Research on Chinese Name Recognition Using BERT-BiLSTM-CRF Model Incorporating Coreference Resolution
Conference: CAIBDA 2022 - 2nd International Conference on Artificial Intelligence, Big Data and Algorithms
06/17/2022 - 06/19/2022 at Nanjing, China
Proceedings: CAIBDA 2022
Pages: 9Language: englishTyp: PDF
Authors:
Jing, Guanjun; Dong, Zhiming; Zheng, Ran; Zhang, Chaoying (China Telecom Research Institute, Beijing, China)
Chen, Yu (China Telecom Research Institute, Beijing, China & School of Software, Nankai University, Tianjin, China)

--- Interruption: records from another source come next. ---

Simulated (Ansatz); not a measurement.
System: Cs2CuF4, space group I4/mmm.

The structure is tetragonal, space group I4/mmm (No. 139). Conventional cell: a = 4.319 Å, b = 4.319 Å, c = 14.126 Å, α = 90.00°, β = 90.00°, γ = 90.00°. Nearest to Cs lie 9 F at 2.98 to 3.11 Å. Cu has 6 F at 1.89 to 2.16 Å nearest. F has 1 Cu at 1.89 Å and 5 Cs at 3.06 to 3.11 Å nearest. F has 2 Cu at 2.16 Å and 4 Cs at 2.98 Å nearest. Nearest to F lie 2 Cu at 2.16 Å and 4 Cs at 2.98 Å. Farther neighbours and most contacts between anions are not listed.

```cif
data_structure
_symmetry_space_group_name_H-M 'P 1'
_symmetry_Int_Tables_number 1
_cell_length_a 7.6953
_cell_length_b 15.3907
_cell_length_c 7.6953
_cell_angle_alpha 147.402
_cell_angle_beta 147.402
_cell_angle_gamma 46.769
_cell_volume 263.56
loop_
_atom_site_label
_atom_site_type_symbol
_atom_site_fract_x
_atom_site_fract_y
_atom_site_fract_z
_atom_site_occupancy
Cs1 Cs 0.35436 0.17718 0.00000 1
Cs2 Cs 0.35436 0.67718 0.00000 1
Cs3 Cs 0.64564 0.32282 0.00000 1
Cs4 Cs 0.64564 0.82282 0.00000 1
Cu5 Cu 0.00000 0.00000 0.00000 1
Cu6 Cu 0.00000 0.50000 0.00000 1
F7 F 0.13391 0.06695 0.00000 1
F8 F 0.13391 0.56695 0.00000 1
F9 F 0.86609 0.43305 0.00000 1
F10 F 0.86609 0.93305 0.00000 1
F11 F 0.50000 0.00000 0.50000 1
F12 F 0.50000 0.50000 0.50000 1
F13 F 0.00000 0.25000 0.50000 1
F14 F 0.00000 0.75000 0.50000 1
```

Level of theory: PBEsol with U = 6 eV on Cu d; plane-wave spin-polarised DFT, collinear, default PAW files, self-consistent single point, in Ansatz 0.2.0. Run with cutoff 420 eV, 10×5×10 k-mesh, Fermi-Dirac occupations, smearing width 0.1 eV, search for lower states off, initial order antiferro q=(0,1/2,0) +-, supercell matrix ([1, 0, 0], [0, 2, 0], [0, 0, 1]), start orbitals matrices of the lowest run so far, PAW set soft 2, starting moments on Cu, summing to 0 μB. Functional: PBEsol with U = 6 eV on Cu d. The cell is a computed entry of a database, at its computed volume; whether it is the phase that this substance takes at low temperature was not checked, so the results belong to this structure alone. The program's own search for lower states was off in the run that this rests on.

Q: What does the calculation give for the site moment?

Wang, Zhaohui; Long, Xianjun (China Telecom Research Institute, Guangzhou, China)
Abstract:
Named Entity Recognition is a basic task in the field of natural language processing. Entities include people’s names, place names and organization names. Compared with other entities, people's names are unique as they may be related to positions, jobs, skills, or personal pronouns. In the entity recognition of people's names, incomplete names become a difficulty in entity recognition. Based on observations, this paper proposes a sequential annotation method combining with coreference resolution to improve name recognition, which can effectively alleviate the problem of incomplete name recognition, and solve the problems of unclear pronoun reference avoiding high labor cost. Early warning system of internet public opinion refers to the necessary means taken to resolve and deal with the crisis during the period between early signs of crisis and perceptible loss has been caused. Specifically, data enhancement is firstly carried out by using public-opinion-related information, which can effectively solve the problem of insufficient annotation data in practical application. Secondly, in order to better learn contextual features, this paper uses BERT, a language pre-training model, and bidirectional short and long-term memory network. Then, conditional random field modeling is used to label the sequence relations. Finally, for personal pronouns in the text, coreference resolution algorithm is added to improve personal name recognition. Experimental results on public data sets and the chosen data sets show the effectiveness of the proposed method.